I am incredibly disappointed in Lego’s recent decision to lay off 1,400 staff even tough they have near-record profits. Here are the facts:
- Lego’s revenue fell 5 percent in the first half of 2017 to 14.9 billion Danish kroner ($2.38 billion) compared with 15.7 billion Danish kroner in H1 2016.
- Net profit came in at 3.4 billion Danish kroner, compared with the first half of 2016’s 3.5 billion Danish kroner.
- They will therefore lay off 1,400 people – approximately 8% of the workforce.
Normally in a situation like this, I’d suspect leadership of doing layoffs to placate stockholders, but Lego is privately owned, so that’s clearly not the case here.
Crucially, the company is not losing money. In fact, even though sales have fallen slightly, profits are essentially constant and at near-record levels for the company, so it’s hard to see exactly what motivates this move.
What has really surprised me is that there has been no pushback or criticism from the financial press. It makes you wonder: What kind of a business climate are we living in when this kind of decision is met with nothing but approval from all observers?
I’m sure no one at Lego or in the financial press cares the slightest bit what I think, but I thought it was important that someone speak out against this kind of leadership. Hence this article.
Lego´s chairman of the board and former CEO, Jørgen Vig Knudstorp, says that the layoffs come because the company has become too big and complicated:
The way we do business, the way we do our marketing, the way we do our market management, but also how we run the whole administration of the company unfortunately has become too complicated as we’ve grown the company massively over the past 12 to 13 years.

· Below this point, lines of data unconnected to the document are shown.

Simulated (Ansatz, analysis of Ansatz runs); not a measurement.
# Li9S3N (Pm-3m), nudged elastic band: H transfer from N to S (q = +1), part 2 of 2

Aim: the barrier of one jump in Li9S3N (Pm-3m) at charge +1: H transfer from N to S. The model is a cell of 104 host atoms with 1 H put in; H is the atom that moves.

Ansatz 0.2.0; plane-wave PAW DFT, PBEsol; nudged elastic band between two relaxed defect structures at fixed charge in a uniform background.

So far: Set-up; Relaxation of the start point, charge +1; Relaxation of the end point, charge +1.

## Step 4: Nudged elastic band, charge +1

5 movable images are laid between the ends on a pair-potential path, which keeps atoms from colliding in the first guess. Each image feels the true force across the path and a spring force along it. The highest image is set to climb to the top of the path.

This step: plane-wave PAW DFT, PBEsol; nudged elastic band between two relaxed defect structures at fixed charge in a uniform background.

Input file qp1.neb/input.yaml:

That’s what’s really hindering us in executing in a strong way – as we used to – and therefore we are finding it harder to grow in some of our very well penetrated and established markets.
But if the organization has become too complex, you don’t fix that just by laying people off – you do that by fixing the organization. In that context layoffs may even be counter-productive. Trying to streamline your organization becomes a lot harder when you’re simultaneously laying off 8% of your staff and dealing with the ensuing organizational and psychological fallout.
Mostly I’m disappointed with the attitude towards employees revealed by this decision. Layoffs carry huge psychological costs for both those who lose their jobs and for those who remain and therefore they should be a last resort when all other options are not sufficient. In this case, lego clearly had many, many other options.
I see this move as a huge lost opportunity for Lego. They could have cemented their reputation as a good workplace that can handle a minor drop in sales and profits in a way that doesn’t make staff pay the price.
As a consequence, I have removed all mentions of Lego from my next book, Leading with Happiness. I’d included them in a couple of places as an example of a company where leadership cares deeply about its people – this is clearly not the case any more.
What should they have done instead? In my next book I share the story about a tech company that lost half their revenue and found a way to come out stronger and more profitable without laying off a single person. If a company can do that when it’s very survival is threatened, Lego could definitely have done something similar when they’re still incredibly profitable.